The first step is a $60 million fund, drawn from shareholders’ pockets, to which households and small businesses can apply for subsidized bills. It’s a drop in the bucket for a company whose annual net income reached $2.8 billion in 2025, up from $2.5 billion the previous year, but otherwise fairly standard fare for corporate social responsibility.
The second step involves agreements that make data centers or other large new customers responsible for their share of transmission system costs over time, so existing customers aren’t left paying if a data center project doesn’t materialize. “If you’re serious about your load, then you can commit to it. If not, that’s ok, but then we’re not going to build for it,” Butler said. “That’s how you avoid cost creepage to the smaller customers.”
Still, “those security agreements don’t provide [other] customers complete protection from higher rates or cross-subsidies,” said Kent Chandler, resident senior fellow for electricity policy at the R Street Institute and a former utility regulator in Kentucky. And it’s not clear how such agreements could be replicated if the company succeeds with the third step: Operating power plants.

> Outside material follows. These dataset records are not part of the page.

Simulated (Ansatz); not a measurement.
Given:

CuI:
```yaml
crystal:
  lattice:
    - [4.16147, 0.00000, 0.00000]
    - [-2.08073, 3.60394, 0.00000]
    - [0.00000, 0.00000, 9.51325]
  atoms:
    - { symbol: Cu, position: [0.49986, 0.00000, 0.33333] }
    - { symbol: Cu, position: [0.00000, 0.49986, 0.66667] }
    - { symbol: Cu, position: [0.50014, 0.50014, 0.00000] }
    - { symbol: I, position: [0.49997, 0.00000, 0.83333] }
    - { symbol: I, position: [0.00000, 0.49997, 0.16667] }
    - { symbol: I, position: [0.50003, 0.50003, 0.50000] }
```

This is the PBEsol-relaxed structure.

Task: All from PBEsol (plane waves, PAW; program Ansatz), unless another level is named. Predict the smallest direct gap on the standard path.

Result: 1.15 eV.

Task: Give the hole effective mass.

At the moment, Exelon, as the parent company to a group of six regulated transmission utilities, is barred from doing so, and instead acts as a middleman for power that is generated by a host of competing power plant operators. But Butler said it’s essential for state regulators to allow the company back into power generation, so it can invest in closing the supply gap.
It’s easy to see why Exelon would want to jump back into power production, given the stratospheric heights that prices have reached. And as a regulated utility, if it did start to build power plants, it would be able to negotiate with regulators to adjust its prices accordingly and have those prices locked in for decades to come. In the short term, Chandler said, that could indeed benefit customers, since the supply deficit is real. The trouble with the strategy is that it hinges on a bullish forecast for data center demand. If that demand doesn’t actually materialize, then Average Joe customers could be left paying for infrastructure they don’t need.
There’s a kind of circular logic here: Independent power producers (IPPs), whose investor returns depend on making smart bets about future power demand and not building infrastructure they won’t be able to turn a profit on, are skeptical about the true size of the data center boom and therefore conservative about building new generation. PJM itself, the grid region in which Exelon operates, recently slashed its load forecast. Butler said IPPs are guilty of intentionally under-investing in new projects so as to “capitalize off the market of scarcity.”
But Chandler said the reality is companies like Exelon are simply willing to make riskier bets because ultimately they’ll have more ability to pass costs on to customers no matter what. Exelon could create a new Constellation-esque subsidiary to compete in the normal, non-regulated power generation market, Chandler said. Instead, “they only want regulated investments and corresponding high risk-adjusted regulated returns.”
There’s one other problem with Exelon’s strategy, said Rob Gramlich, president of the consulting firm Grid Strategies: Putting them into competition with the existing range of merchant power producers could drive the latter out of business — ultimately perpetuating, rather than solving, the supply crunch. “What sounds like it adds supply,” he said, “might do the opposite.”
Room for Disagreement
Butler said he is confident the company’s plan will yield “long-term solutions to fix the lack of supply,” and that “the largest customers will be paying for their energy needs so costs will never shift to other customers.” He’s already shared this plan with the Federal Energy Regulatory Commission and with Trump administration officials, and is confident it will align with the president’s ongoing push to prevent data centers from passing on their power costs. In the meantime, he said, the company is working with its customers to help them audit their energy use and trim their bills with upgrades like better insulation and lightbulbs: “The cheapest kilowatt is the one never used.”
Notable
- Globally, household energy bills were on average 4% higher in real terms in 2024 than they were in 2019, the International Energy Agency reported this week. And in advanced economies, the share of total household energy spending devoted to electricity — rather than gasoline or other sources — rose from less than 20% in 2000 to 40% today.